It is only after his body has been trained that the intellectual education can begin. Intellectually, Montaigne believes in beginning the students formal education with the sciences, in order to foster the understanding of the world’s natural laws. The tutor should “explain to him the meaning of logic, physics, geometry, rhetoric and the science he chooses” as a way to give him “the marrow and the subject predigested” (118). This explanation of basic scientific principles gives the student the ability to understand and interpret the passages written by famous scientists given to him by the tutor.
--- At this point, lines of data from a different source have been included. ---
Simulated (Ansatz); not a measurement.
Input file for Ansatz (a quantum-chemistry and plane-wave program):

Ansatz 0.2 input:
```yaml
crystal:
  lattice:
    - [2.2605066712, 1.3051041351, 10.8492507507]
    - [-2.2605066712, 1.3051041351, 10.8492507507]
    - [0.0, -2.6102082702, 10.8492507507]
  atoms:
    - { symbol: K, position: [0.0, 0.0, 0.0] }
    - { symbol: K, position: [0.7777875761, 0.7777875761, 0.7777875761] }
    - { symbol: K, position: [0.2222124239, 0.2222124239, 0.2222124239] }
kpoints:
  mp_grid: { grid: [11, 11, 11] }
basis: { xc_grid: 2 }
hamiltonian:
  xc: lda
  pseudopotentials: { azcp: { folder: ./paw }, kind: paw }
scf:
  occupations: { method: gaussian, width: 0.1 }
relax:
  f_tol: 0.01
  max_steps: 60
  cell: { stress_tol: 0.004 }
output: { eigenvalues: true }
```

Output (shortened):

This assertion, that children should be allowed to recognize important information for themselves, is the cornerstone of Montaigne’s theory of education. The other subjects to be studied should be literature and philosophy, and should be taught in the same manner as the sciences. Montaigne argues against the study of grammar and classical languages, such as Greek or Latin, as he believes these to be grounded in memorization as opposed to logical thought and reasoning. Montaigne asserts that the purpose of education is to produce “not a grammarian or a logician, but a gentleman” (125).
However, despite the discourse on formal education, the actual intellectual instruction received is secondary to the child’s overall development as a person. The next part of the child’s education is argued by Montaigne to be the most important. The tutor should not only be an instructor on the matters of reason and logic, but also a moral force in the life of the student. The tutor’s job is to instill strong virtues in the child while he is still young, “instructing him in the good precepts concerning valor, prowess, magnanimity, and temperance, and the security of fearing nothing” (120).
The tutor is to teach the child moderation, civic responsibility, humility and a “honest curiosity to inquire into all things” (114). The goal of this instilling of virtues is to create an adult, “guided only by reason,” who is as capable of making wise decisions as well as being educated (114). The student, only after the competition of a great deal of education in academics and virtues, is taught a final lesson about interactions with others.
At some point in the education the pupil is expected to interact with others and put his education to use. The student is expected to visit other countries in order to interact with a diverse array of people and cultures. Through these interactions the pupil will further his own education by rubbing and polishing his “brains with the contact with those of others” (112). The informal education through experience leads the student to gain a grasp of social situations and begin to understand the way society works.
The ultimate goal in this is to have the student “put everything to use” by finding valuable education in all of those around him (114). Montaigne even goes so far as to assert that eventually “even the stupidity and weakness of others will be an education to him” (115). Overall, with the completion of the relationship between tutor and pupil the end result will be a reasoning, virtuous, educated and extremely wise individual who will be well equipped to deal with the world and who will be constantly bettering himself.